The hardware half fills a standard rack and needs no special cooling.

HPE expects to be able to scale this prototype to an exabyte-scale single-memory machine. Beyond that, HPE hopes to scale to an almost limitless memory pool of 4,096 yottabytes, which is two hundred and fifty thousand times the size of the existing digital universe.

Bresniker said: “When I joined HP in 1989 we did it all – we built our own chips and even had our own database software. You can’t be that vertically integrated any more, this is a conversation we’re having with the whole industry.”

The Machine will not ship as a product but will influence HPE’s, and other companies, future hardware strategy.

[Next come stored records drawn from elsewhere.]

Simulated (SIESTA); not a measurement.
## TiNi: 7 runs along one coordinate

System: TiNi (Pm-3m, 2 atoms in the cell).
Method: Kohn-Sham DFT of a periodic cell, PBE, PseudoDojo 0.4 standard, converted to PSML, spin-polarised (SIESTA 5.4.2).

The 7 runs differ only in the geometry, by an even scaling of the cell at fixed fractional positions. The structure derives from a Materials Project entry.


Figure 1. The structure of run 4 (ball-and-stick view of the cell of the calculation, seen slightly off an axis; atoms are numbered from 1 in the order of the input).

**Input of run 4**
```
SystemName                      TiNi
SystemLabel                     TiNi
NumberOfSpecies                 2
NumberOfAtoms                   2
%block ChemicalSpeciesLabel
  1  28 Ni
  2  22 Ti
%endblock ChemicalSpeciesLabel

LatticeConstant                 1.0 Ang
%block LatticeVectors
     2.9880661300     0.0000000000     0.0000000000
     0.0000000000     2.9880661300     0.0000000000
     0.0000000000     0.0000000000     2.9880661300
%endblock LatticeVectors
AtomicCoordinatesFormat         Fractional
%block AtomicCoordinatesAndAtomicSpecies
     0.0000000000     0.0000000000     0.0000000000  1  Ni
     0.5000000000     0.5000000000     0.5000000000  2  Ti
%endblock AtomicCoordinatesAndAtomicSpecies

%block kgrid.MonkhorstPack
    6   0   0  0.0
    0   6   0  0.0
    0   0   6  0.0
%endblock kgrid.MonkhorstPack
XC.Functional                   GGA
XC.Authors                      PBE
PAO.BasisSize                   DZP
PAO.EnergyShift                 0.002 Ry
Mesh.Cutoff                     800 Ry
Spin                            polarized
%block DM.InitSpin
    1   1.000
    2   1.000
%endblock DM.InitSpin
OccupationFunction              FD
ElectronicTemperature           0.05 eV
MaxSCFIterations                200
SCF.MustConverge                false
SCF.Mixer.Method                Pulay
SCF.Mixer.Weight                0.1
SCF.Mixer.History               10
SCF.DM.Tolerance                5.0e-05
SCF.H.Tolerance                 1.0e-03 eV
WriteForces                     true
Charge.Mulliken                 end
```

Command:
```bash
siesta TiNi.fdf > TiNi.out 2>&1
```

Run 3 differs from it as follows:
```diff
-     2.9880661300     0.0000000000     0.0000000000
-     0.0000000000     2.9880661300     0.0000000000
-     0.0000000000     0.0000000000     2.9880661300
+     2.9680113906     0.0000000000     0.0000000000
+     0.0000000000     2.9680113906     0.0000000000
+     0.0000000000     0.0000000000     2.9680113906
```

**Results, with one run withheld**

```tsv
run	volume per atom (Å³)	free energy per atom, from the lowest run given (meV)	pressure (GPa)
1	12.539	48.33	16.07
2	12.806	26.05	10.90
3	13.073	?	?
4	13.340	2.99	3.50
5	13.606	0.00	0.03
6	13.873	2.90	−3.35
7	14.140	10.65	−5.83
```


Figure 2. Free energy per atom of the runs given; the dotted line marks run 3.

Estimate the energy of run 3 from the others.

Bresniker said its appearance in enterprise data centres depends on the supply chain, on silicon development, on the agreement of specifications and on the speed of software development.

He expects scientific high performance computing in universities to be an early adopter partly because it is currently at the limits of computing infrastructure and is able to accept the risk profile and the need for code to be optimised.

Currently, the prototype runs a programme which analyses huge data log files looking for signs of advanced persistent threats.

Bresniker said the company is committed to genuinely operating in the open and collaborating with the open source community. He said the platform provides an opportunity to exploit existing software skills but also to look at problems in entirely new ways.

Software development has always been limited but also directed by Moore’s Law – chip design and software upgrades have followed the same path. If memory-centred computing becomes the norm then we will need to think about software development in completely different ways.